Unable to use kube-vip-cloud-provider in CAPV clusters #3164

ybizeul · 2024-08-21T21:07:19Z

/kind bug

What steps did you take and what happened:

Provision a new cluster with a control node and a worker node
Deploy kube-vip-cloud-provider
Configure ip ranges for the provider
Create a new LoadBalancer service
the provider annotates the service correctly with IP from the pool
kube-vip fails with :

time="2024-08-21T18:55:27Z" level=error msg="[endpoint] unable to find shortname from my-cluster-lbd6d"

What did you expect to happen:

I was expecting kube-vip to assign external ip to the IP given by kube-vip-cloud-provider

Anything else you would like to add:

This seems to be related to kube-vip/kube-vip#723 which prevents provisioning of the IP on the service when node names aren't FQDNs (which is what CAPV does it seems, and I didn't find a way to change that yet. Adding a searchdomain leads to the same result).

After changing kube-vip Pod image to v0.8.2 in cluster.yaml as :

apiVersion: controlplane.cluster.x-k8s.io/v1beta1
kind: KubeadmControlPlane
[...]
spec:
  kubeadmConfigSpec:
[...]
    files:
    - content: |
[...]
            image: ghcr.io/kube-vip/kube-vip:v0.8.2
[...]
      path: /etc/kubernetes/manifests/kube-vip.yaml

Environment:

Cluster-api-provider-vsphere version:

v1.11

Kubernetes version: (use kubectl version):

Client Version: v1.31.0
Kustomize Version: v5.4.2
Server Version: v1.31.0

OS (e.g. from /etc/os-release):

NAME="Flatcar Container Linux by Kinvolk"
ID=flatcar
ID_LIKE=coreos
VERSION=3975.2.0
VERSION_ID=3975.2.0
BUILD_ID=2024-08-05-2103
SYSEXT_LEVEL=1.0
PRETTY_NAME="Flatcar Container Linux by Kinvolk 3975.2.0 (Oklo)"
ANSI_COLOR="38;5;75"
HOME_URL="https://flatcar.org/"
BUG_REPORT_URL="https://issues.flatcar.org"
FLATCAR_BOARD="amd64-usr"
CPE_NAME="cpe:2.3:o:flatcar-linux:flatcar_linux:3975.2.0:*:*:*:*:*:*:*"

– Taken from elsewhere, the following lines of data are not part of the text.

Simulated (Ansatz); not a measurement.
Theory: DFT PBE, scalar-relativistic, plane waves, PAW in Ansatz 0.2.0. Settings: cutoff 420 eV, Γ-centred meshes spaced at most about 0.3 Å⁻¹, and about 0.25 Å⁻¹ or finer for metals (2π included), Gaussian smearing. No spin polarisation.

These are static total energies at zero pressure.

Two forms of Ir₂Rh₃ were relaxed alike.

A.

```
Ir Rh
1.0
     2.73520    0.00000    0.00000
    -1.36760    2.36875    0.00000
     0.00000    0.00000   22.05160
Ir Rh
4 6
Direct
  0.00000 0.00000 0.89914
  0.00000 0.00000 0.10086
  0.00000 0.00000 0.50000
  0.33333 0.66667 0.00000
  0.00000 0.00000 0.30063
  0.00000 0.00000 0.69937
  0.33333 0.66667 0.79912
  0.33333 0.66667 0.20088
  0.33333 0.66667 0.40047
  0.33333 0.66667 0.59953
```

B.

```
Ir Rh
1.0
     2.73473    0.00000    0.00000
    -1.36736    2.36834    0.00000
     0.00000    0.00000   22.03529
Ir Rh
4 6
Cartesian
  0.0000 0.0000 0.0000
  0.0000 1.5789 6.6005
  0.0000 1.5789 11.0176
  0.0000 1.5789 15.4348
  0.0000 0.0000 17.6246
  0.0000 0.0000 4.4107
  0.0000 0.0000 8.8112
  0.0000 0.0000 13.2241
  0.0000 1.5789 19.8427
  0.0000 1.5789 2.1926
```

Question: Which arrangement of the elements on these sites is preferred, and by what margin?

The text was updated successfully, but these errors were encountered:

lubronzhan · 2024-08-22T05:04:53Z

More of a limitation in kube-vip. And as we discussed in slack, this is fixed in kube-vip 0.8.

But even kube-vip is bumped to 0.8, since node name doesn't match the fqdn name, CPI will fail to find the corresponding VM for the node.

I think we should revert this PR fcd243d

It was aiming at addressing the node name length issue, but then if customer has search domain defined for hostname and the length is within 64 character, CPI will fail to initialize node

If you all think it's reasonable I can create an issue to revert it

ybizeul · 2024-08-22T06:47:13Z

Thank you @lubronzhan.

I will also add my remarks from this morning.

We have that issue with node names, related to v0.6.4, which isn't a problem for initial deployment and control plane HA
But as it is, the kube-vip static pods are only deployed on control nodes anyways, which, as far as I know, doesn't have LB Service resources.

Maybe CAPV intended way to implement kube-vip for workloads is through a new daemonset on the workload cluster, the problem with that is the control plane kube-vip has svc_enable to true so I'm afraid both will try to handle the new resources.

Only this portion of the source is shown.